Bust of Nefertiti
Claire Voon, Artists Covertly Scan Bust of Nefertiti and Release the Data for Free Online, Hyperallergic, 19 February 2016
Last October, two artists entered the Neues Museum in Berlin, where they clandestinely scanned the bust of Queen Nefertiti, the state museum’s prized gem. Three months later, they released the collected 3D dataset online as a torrent, providing completely free access under public domain to the one object in the museum’s collection off-limits to photographers. Anyone may download and remix the information now; the artists themselves used it to create a 3D-printed, one-to-one polymer resin model they claim is the most precise replica of the bust ever made, with just micrometer variations. That bust now resides permanently in the American University of Cairo as a stand-in for the original, 3,300-year-old work that was removed from its country of origin shortly after its discovery in 1912 by German archaeologists in Amarna.

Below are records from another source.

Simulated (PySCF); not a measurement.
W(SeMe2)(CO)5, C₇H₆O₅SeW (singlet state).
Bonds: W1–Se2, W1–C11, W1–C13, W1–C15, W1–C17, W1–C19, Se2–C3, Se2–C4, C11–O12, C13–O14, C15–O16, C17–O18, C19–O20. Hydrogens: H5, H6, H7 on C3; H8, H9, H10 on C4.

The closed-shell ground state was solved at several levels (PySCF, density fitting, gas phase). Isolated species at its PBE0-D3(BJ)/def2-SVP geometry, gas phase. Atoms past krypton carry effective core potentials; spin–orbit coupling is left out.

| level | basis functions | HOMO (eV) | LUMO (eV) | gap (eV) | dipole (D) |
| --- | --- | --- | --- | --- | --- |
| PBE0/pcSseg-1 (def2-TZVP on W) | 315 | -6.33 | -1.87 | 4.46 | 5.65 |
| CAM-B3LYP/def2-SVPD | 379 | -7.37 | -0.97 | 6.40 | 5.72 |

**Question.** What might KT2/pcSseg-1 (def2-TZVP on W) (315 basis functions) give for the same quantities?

The project, called “The Other Nefertiti,” is the work of German-Iraqi artist Nora Al-Badri and German artist Jan Nikolai Nelles, who consider their actions an artistic intervention to make cultural objects publicly available to all. For years, Germany and Egypt have hotly disputed the rightful location of the stucco-coated, limestone Queen, with Egyptian officials claiming that she left the country illegally and demanding the Neues Museum return her. With this controversy of ownership in mind, Al-Badri and Nelles also want, more broadly, for museums to reassess their collections with a critical eye and consider how they present the narratives of objects from other cultures they own as a result of colonial histories.